I have told this story many times since I had cleaned out Mom’s house and found the shoebox in the attic a week after she died in 1997.

I just never know how to make sense of it. I thought of writing a novel about it and even had finished a few chapters, but life got in the way and there it sat inside my laptop going nowhere.

I thought of a short story, much less work than a novel that might take years.

And yet, I wanted to see it all played out before my eyes so I decided to write a play in hopes I could watch my father come to life on a stage, to feel his presence, something I had felt little of while growing up in a Cape Cod house he built on Desna Street in Piscataway, New Jersey, with his own hands. The play is still a work in progress, but I will finish it to acknowledge the man who helped bring me into this world.

On the day I found the shoebox, I was taking one last look around the house before turning the keys over to the new owner.

When I checked the attic again, my eyes were drawn to a floor space where my father had placed an American Flyer train set that never came out of the box and never circled a single Christmas tree and was finally sold 20 years after he died when Mom needed extra cash to help make the mortgage payment.

I looked to my left and the dust covered shoebox lay under a rafter.

Inside were 22 small envelopes, yellowed with age. Each was postmarked in 1939 with Thomas Jefferson imprinted upon a 3-cent stamp.

They were addressed to Miss Verna Reshetar from Hazleton. This was my mother’s maiden last name before she married my father in 1941. The return address was Lowell, Massachusetts.

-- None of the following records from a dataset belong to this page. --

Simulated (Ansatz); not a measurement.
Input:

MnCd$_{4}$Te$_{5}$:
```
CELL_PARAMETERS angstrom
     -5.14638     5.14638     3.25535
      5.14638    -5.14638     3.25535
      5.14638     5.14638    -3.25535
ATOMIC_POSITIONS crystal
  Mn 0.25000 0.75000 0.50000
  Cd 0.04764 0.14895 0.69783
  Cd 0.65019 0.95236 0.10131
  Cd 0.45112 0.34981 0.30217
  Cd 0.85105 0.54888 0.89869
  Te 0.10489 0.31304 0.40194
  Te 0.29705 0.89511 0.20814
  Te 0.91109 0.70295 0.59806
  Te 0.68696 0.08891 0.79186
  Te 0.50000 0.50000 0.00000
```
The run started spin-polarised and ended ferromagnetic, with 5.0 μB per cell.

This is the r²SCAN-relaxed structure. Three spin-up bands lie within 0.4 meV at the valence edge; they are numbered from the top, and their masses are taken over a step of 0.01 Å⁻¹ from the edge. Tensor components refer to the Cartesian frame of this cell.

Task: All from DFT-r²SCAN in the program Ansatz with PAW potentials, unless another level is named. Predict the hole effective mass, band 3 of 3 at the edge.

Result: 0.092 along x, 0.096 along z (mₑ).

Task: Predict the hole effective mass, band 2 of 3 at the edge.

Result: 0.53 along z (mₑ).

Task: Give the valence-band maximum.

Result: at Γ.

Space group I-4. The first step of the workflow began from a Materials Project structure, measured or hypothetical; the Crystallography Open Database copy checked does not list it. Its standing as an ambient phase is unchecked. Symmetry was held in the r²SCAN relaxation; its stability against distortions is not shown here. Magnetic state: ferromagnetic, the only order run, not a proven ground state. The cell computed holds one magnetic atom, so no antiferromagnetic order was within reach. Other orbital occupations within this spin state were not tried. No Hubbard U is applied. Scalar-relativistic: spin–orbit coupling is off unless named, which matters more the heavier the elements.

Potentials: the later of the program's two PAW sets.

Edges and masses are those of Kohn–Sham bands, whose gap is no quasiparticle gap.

I never knew my father to be healthy. He had been stricken with restless legs, bleeding ulcers, and emphysema so debilitating that he could not be regularly employed. We were very poor.

I was a paperboy. If I wanted anything, I had to pay for it myself. Besides my mother ironing wealthy people’s clothes and cleaning their houses, we lived on welfare and food stamps most of the time.

We were a broken family.

Angry arguments between my mother and father, fueled by alcohol on Saturday nights that lasted way past midnight had me curling my pillow over my 11-year-old ears while I lay in bed.

My father was never of importance to me. He was just a man passing by in the hallway when I was walking toward the kitchen.

He yelled at me for coming home late one night and I snapped, “Oh, is that you who’s pretending to be my father?”

He died after having awakened from a 26-day coma in 1970 at the age of 52 when I was 19 and about to begin my freshman year at Rutgers University. During the three-day viewing before the funeral, I stared at him in the open casket asking myself, “Who is this man?”

Twenty-seven years later, I found out who he had wanted to be when I opened the shoebox and read one of his letters dated Nov. 19, 1939, to my mother to be.

“Darling of mine,

I’m thinking of you so much that I can hardly remember that today is my birthday. Sweetheart, while I still am so sad from missing you, I sit at the table and dream of you with my eyes wide open. Mrs. Shuba made me supper and a cake and put 22 candles on top. As soon as I blew out the candles, I thought what a lucky guy I’m going to be when you become my wife and we can start a family.

I look around the table for you, but of course, you’re not here. We move a little closer to the day when I can come to you and have you all to myself. I will write again one day next week.

Stay as sweet as you are,

Your loving future husband,

Nick

Every letter in the shoebox said the same thing with his pledge of love to his soon to be bride.

I was shocked to say the least. He was not that man I remember from our house on Desna Street where he never showed an ounce of affection for Mom or for me. How could he be the man in the shoebox, filled with love for her, his “darling of mine”?

His letters defined a man with hopes and dreams for a good life and a wonderful family, dreams that after they married had drifted too far away from his grasp and had blackened into the darkest of nightmares.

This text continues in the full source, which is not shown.